But my chief reason for rejoicing on our arrival at Mosul was that I there had a rare opportunity to complete observations which, during the greater part of our journey, I had been making on the condition and influence of what are known as the Eastern Churches. I do not speak of an “Eastern Church,” about which so much has been written, for such an organization, as contradistinguished from a Western Church, is mere fiction.

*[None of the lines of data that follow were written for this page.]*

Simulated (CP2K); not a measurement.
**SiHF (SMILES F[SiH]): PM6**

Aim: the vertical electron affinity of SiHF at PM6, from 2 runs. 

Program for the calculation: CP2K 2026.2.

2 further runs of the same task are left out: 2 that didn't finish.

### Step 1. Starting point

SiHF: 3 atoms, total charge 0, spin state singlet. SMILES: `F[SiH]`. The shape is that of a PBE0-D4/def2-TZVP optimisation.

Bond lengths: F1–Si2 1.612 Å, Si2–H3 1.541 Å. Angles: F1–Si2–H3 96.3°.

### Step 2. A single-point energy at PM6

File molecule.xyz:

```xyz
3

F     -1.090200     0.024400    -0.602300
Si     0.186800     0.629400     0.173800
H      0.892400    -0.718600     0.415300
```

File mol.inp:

The noted Venetian traveler, Marco Polo, in writing of the inhabitants of Mosul, declares:

There is a kind of people called Arabi and these worship Mohammed.[318] Then there is another description of people who are called Nestorian and Jacobite Christians. These have a Patriarch whom they call the Jatolic [he means Catholic] and this Patriarch creates Archbishops and Abbots and Prelates of all other degrees and sends them into every quarter, as to India, to Baudas [Bagdad] or to Cathay, just as the Pope of Rome does in Latin countries. For you must know that though there is a very great number of Christians in those countries, they are all Jacobites and Nestorians; Christians, indeed, but not in the fashion enjoined by the Pope of Rome, for they come short in several points of the faith.[319]

Nearly five and a half centuries after the illustrious Venetian traveler had dictated these lines, the erudite historian and Orientalist, von Hammer-Purgstall, referring to the inhabitants of the terraced city of Mardin, located between Edessa and Mosul, wrote: “There Sunnis and Shias, Catholic and Schismatic Armenians, Jacobites, Nestorians, Chaldæans, Sun, Fire, Calf and Devil worshipers dwell one over the head of the other.”[320]

These two quotations from writers who lived in such widely separated periods give one a fair idea of what has long been the religious affiliations of the greater part of the population of Mesopotamia and what, with slight changes, they are still to-day.

Dismissing the Moslems and Pagans just mentioned as without the purview of this chapter, a few pages on the different Christian bodies above-mentioned will aid the reader to form an intelligent estimate of the present condition of some of these Churches of the East and of their relations to one another.

We begin with the Nestorians as they constitute the oldest of the existing dissident Churches. The Arians, Novatians, Paulinists, and scores of other heretics who gave such trouble to the early Christian Church have long disappeared and only students of heresiology now know what doctrines they really professed.

The distinguishing tenet of Nestorianism, which owes its origin to Nestorius, Patriarch of Constantinople from 428 to 431, is the assertion that in Christ there are two persons—the human and the divine—and the denial that the Mother of Christ is the Mother of God. The Catholic doctrine, as defined by the third Œcumenical Council held at Ephesus in 431, is that in Christ there is but one person—the person of the Son of God—and that the Blessed Virgin Mary is the Mother of God—Θεοτόκος.

From its beginning Nestorianism has been essentially an eastern organization and was early adopted by the successors of the “Parthians, Medes, Elamites, and inhabitants of Mesopotamia,” who, on the first Pentecost, were so amazed to hear the Apostles in Jerusalem speaking in divers tongues the wonderful works of God.[321]

On account of political and other reasons, the Nestorians soon became separated from the rest of Christendom. Banished from Edessa in 489 by the Emperor Zeno, they fled to Nisibis which then belonged to Persia. The Persian King, learning that they did not profess the same creed as that held by the Byzantines, with whom he was always at war, took them under his protection. From that time the Nestorian Church, which eventually became almost forgotten west of Mesopotamia, had an extraordinary development in the East. For, although from his palace, in the twin city of Seleucia-Ctesiphon, the Nestorian Katholicos sent missionaries to Arabia and Syria and Egypt, by far the larger number went to far-off India and China. In the thirteenth and fourteenth centuries, when the Nestorian Church attained its greatest development, the jurisdiction of the Nestorian Katholicos rivaled in extent that of the greatest of the Byzantine Patriarchs. For then the supreme head of the Nestorians ruled over a vast number of bishops who were stationed at important points in Asia from Mosul to Malabar and from Jerusalem to Java and Peking.[322]